NEW YORK – Esther Markaki is a multitalented performer, born and raised in Athens, Greece, but from a young age was drawn to the United States. The actress/singer-songwriter/dancer/choreographer moved to New York City recently to pursue her dream and in only a short time has made significant strides in her career with roles in film, TV, and onstage. Markaki spoke with The National Herald about her life and work.
When asked if she always wanted to go into acting, Markaki said she did and was “always involved in theater, music, and acting.” She loves film and theater, noting that her parents took her as a child to Epidaurus for the famous festival. Markaki is grateful for the opportunity to pursue her dream, noting that “I get to do what I love, write songs, acting, dancing, choreography, and New York is the center of everything I love.”
She earned her Bachelor of Science in Business Administration at Deree – The American College of Greece, and worked on a Master of Arts in London. Returning to Greece, Markaki worked in marketing for a year and a half, but was “miserable.”

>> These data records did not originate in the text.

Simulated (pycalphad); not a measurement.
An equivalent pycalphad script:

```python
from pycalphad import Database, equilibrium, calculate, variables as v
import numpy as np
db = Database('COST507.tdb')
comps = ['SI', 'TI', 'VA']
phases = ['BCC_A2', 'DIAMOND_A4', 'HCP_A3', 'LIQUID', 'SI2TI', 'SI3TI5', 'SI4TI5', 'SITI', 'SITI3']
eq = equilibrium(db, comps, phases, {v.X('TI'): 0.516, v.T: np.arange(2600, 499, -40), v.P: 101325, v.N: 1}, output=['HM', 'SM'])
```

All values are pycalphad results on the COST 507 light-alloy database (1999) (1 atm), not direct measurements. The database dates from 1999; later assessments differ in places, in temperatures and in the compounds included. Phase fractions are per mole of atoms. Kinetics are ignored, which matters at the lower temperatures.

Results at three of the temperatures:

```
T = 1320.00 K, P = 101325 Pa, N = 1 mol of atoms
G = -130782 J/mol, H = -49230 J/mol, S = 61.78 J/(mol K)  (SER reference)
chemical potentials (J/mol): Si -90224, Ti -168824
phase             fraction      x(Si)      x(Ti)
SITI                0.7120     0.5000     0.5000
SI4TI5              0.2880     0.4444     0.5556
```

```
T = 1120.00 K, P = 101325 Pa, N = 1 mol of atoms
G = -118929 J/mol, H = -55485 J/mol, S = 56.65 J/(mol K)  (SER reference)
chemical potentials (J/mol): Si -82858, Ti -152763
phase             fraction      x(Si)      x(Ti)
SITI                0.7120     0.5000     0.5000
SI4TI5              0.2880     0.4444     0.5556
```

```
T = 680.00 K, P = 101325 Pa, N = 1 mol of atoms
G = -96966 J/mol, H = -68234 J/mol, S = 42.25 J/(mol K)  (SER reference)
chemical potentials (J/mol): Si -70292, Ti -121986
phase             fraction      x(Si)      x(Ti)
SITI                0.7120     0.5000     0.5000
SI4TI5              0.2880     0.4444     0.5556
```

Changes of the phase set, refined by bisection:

She told TNH that in the “Spring of 2015 I decided to apply to New York Film Academy for a 4-week workshop in New York City, and then in September 2015, once I came for the workshop, I decided I wanted to move here permanently.”
She recently appeared in the sold-out, off-Broadway production of Sophocles’ Electra, directed by Leonidas Loizides. Markaki was one of the leading members of the Chorus, and provided guidance and training to the other members as well as often assisting the composer/director’s assistant during rehearsals. The physically demanding role in the ancient tragedy left Markaki with some bruises, and, she pointed out, wearing knee pads beneath her costume would have been anachronistic. Historical accuracy was the priority in the end, and her performance along with the other members of the Chorus added layers of intensity to the drama.
When asked about the types of roles she prefers, Markaki noted that being more of an introvert, she feels more comfortable acting on screen, but she does love both the theater and film, and looks for roles that are challenging, offer something to connect with, and relate to, whether the role is comedic or dramatic.
Markaki pointed out that in her own life, she has learned lessons from movies, they help you escape or go deeper, to find something, recalling the catharsis of ancient Greek drama. “It’s sometimes cathartic to cry when you see a movie,” she said, referring to the healing aspects of art, “you laugh, cry, heal.”
“I want to be a part of projects that help people,” Markaki said.
Among the actresses she admires- Meryl Streep, Kate Winslet, Amy Adams, and Cate Blanchett, “for their choices and investing in their work.”
Helping others is also a priority for Markaki who appreciates her family’s support, but realizes that others may not be so lucky. “If I make it, I’m going to help other actors,” she said, referring to the profession’s challenges, the competition for opportunities and the high cost of living in New York.
“I’ve been there, I know how hard it is,” Markaki said, “I dropped out of everything and moved halfway across the world. You have to invest, it is a full-time job auditioning, trying to get an agent. If you love what you do, nothing can stop you.”
She continued, “I wake up in the morning and I want to do this. I have the opportunity and thank God, my family.”
Markaki is one of three siblings, her older brother Costis is a project manager and musician living in Los Angeles. Her parents- Manos and Ida, and older sister Valia, who works in psychology, live in Greece.
“I am so grateful,” she said, “hopefully, I will be able to repay them literally and metaphorically, and hopefully, make them proud and my country.”
Greece is a great place to grow up, Markaki said, adding that she hopes her generation will be able to create more opportunities for Greeks who are struggling. “I’m trying to do everything I can, I love and support my country, and creating a legacy so maybe I can go back one day and help even more.”
Of her move to the U.S., Markaki noted, “I’m so grateful, I feel like I was meant to be here. If I came at 18, maybe I wouldn’t have appreciated it. Now, I’m prepared to fight so much more.”